A solution, please! Something has spilt on our carpet and we have tried everything to clean it. It is a circle about 10″ in diameter; not just a stain, but all stuck together. I have a hunch it was oil. I have tried carpet cleaner, specifically Folex, soap and water, but it didn’t come out. Any ideas? Many thanks, Carole
Are you sure the stain is grease? It is strange that the fibers are stuck together. The first step whenever a grease spill occurs is to thoroughly cover the area with a thick even layer of cornstarch. Work the cornstarch into the stain and watch the stain disappear; because cornstarch is an absorber. Blot the area with water and a dishcloth until the mess is gone. Another option is use clear dish soap and hot water. Since dish soap was developed as a grease cutter it does wonders at well, cutting grease. Some people have also had great results with mechanics waterless hand cleaner but test it on a small inconspicuous area first. The challenge in experimenting with different products is that sometimes products can actually set a stain making it very difficult to remove. If the grease stain does not budge, you may need to call a professional carpet cleaner to help. You can also spray the area with WD-40 and remove the adhesion. Then apply dish soap and water and blot.

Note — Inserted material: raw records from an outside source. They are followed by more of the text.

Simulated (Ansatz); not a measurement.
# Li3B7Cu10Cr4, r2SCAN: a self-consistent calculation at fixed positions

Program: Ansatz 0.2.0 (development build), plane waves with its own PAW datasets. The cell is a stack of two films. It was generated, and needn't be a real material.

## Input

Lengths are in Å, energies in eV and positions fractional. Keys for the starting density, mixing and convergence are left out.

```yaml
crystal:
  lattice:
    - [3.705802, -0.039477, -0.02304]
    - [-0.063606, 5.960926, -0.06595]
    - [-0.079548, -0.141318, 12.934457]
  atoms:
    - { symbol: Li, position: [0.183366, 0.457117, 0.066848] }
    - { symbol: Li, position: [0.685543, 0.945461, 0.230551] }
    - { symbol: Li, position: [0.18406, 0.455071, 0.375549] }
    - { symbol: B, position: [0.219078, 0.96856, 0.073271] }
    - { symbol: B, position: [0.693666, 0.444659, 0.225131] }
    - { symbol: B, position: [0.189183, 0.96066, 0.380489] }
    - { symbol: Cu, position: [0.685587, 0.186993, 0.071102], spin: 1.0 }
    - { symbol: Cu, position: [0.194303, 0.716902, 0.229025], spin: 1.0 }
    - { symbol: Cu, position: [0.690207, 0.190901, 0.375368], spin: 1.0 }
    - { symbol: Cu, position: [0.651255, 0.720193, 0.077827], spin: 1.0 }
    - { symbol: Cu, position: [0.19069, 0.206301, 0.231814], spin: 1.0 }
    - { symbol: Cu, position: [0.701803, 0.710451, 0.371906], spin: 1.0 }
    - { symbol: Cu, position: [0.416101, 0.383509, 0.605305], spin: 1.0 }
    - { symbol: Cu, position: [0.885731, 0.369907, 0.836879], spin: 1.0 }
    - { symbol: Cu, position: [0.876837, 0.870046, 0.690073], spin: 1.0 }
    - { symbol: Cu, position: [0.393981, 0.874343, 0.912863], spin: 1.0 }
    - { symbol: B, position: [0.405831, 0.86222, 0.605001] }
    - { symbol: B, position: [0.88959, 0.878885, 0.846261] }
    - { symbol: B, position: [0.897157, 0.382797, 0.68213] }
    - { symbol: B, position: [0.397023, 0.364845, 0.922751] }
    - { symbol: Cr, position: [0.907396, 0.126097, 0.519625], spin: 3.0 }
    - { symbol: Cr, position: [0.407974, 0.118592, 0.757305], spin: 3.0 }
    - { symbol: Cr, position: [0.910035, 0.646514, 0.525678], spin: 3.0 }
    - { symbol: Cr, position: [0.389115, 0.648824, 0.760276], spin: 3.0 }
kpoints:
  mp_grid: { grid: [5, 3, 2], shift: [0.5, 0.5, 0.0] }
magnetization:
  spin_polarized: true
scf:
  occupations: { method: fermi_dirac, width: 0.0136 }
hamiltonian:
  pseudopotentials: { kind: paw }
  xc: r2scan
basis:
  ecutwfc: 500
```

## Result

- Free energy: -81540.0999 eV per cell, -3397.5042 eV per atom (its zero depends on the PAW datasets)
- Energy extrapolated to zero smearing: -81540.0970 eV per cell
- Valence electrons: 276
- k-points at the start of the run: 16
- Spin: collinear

I love brown chocolate more than anyone in the entire world. However, white chocolate is something that I can live without. What exactly is white chocolate? Morisa
I agree! Nothing beats the great taste, texture not to mention versatility of chocolate. White chocolate is an imposter and should not even call itself chocolate. According to the Food and Drug Administration, white chocolate is really not chocolate at all because it does not contain “chocolate liquor” from the cocoa bean. It is a blend of cocoa butter, sugar, milk and flavorings. I guess I could give up the habit of eating chocolate everyday…what am I saying, I’m no quitter!
I like buying whole wheat bread for my family. What is the best way to store it? Kendra
Whole wheat flour is milled from the entire wheat kernel-endosperm, bran and germ. Baked products made with whole wheat flour have a heavier, more compact texture. Because the wheat germ contains fat, whole grain flour is susceptible to becoming rancid. It should be refrigerated or frozen in an airtight container if it is to be stored for a long period of time.
From time to time my wife uses the peel from oranges to make a coarse-cut marmalade which is spiced with a small quantity of rum. A recent batch resulted in a very dark marmalade quite different from the normal orange color. We wonder if some chemical used to deter insects or mold is responsible for the color. The same saucepan was used for both batches. Unfortunately, the peels were obtained
from several purchases of oranges making it impossible to follow-up with a specific grocery or grower. Have you encountered this question before? We would love to have an answer. Naturally, we are reluctant to consume the marmalade if it contained a chemical contaminant. Greetings and very best wishes. John
There are a few factors that can contribute to homemade marmalade color differences. If you scald a batch even slightly, it will still be consumable only darker. Another factor is that most citrus comes in during the season, winter. But there are varieties of oranges that arrive during other parts of the year. The area and temperature in which the fruit was grown can make a big difference as to the color of the final product. In my opinion the color change culprit is none other than the rum. Depending on the country in which the alcohol came from and how it was manufactured this is likely why your marmalade turned out dark. The marmalade sounds safe to eat but if you are not sure discard it.
Important Feedback from Reader:
I have a solution that I’ve used for maggots in onions for years. Sprinkle laundry detergent powder, not liquid, in the row before planting. It has kept them away for years. It is also good to rotate your plants each year. Gary
Fabulous Tips of the Week!
- When making spudlicious mashed potatoes use either Russet or Yukon Gold.
- Cut raw potatoes into even pieces.
- Cook potatoes in salt water until they are falling apart. I like to add a clove of garlic to the pot for extra flavor.
- Don’t use a food processor to mash. Sure it’s faster but it often turns into a gluteny mess.
- For really creamy potatoes, add lots of warm, milk.
- Top with butter, chives or bacon bits.